With national unemployment hovering above 9 percent, a leading House Democrat is pushing to establish a "supercommittee" for creating jobs.
Rep. John Larson (Conn.), chairman of the Democratic Caucus, wants to amend the recently passed debt-limit package to establish a joint select committee on job creation to operate alongside the already mandated Joint Select Committee on Deficit Reduction.
In a "Dear Colleague" letter sent to House members earlier in the week, Larson argued that the nation's jobs crisis is only exacerbating its long-term fiscal problems and therefore demands Congress's immediate attention.
"This high unemployment poses a very real short-term fiscal crisis, because it drains the federal coffers through increased government spending and reduced tax revenues," Larson wrote in the Aug. 8 letter.
"Families are being forced out of their homes, children are being forced to forgo higher education, the elderly are being forced to retire early without nearly enough saved to cover their long-term costs," he said. "If not addressed, I believe the social costs of unemployment will dramatically damage the United States’ status in the world and prevent us from emerging from this recession."
Larson's jobs committee would be set up in identical fashion to the emerging deficit panel, but instead of coming up with a strategy for deficit-reduction, the panel would design a plan to provide every American with a job within a decade.

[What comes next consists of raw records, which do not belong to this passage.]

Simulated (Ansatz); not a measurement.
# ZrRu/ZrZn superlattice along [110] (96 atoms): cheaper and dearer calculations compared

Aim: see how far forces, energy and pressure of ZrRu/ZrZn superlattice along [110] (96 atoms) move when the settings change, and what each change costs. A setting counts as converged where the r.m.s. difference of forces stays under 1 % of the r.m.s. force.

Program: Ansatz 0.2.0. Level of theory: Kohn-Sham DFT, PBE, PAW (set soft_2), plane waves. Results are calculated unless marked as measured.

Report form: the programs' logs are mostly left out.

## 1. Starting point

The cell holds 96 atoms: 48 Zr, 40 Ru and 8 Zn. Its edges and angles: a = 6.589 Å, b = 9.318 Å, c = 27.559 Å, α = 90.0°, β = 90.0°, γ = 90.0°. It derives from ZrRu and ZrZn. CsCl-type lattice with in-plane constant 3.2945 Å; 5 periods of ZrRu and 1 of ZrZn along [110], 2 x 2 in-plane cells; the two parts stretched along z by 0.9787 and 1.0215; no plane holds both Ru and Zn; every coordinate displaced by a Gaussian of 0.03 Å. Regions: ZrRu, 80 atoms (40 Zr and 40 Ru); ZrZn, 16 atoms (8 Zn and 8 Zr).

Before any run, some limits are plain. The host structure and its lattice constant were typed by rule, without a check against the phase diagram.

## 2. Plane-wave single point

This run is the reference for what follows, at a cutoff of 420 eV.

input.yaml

"This would allow the Congress to simultaneously consider both our near-term (high unemployment) and our long-term (growing debt) challenges later this year," Larson wrote. "Just like the Deficit Committee, all options would be on the table. We owe the American people nothing less."
Larson's push arrives as congressional leaders have already appointed nine of the 12 members who will sit on the deficit-reduction supercommittee. The lawmakers are tasked with finding at least $1.5 trillion in government savings over the next decade.
The Connecticut Democrat is planning to introduce his jobs amendment when Congress returns to Washington next month.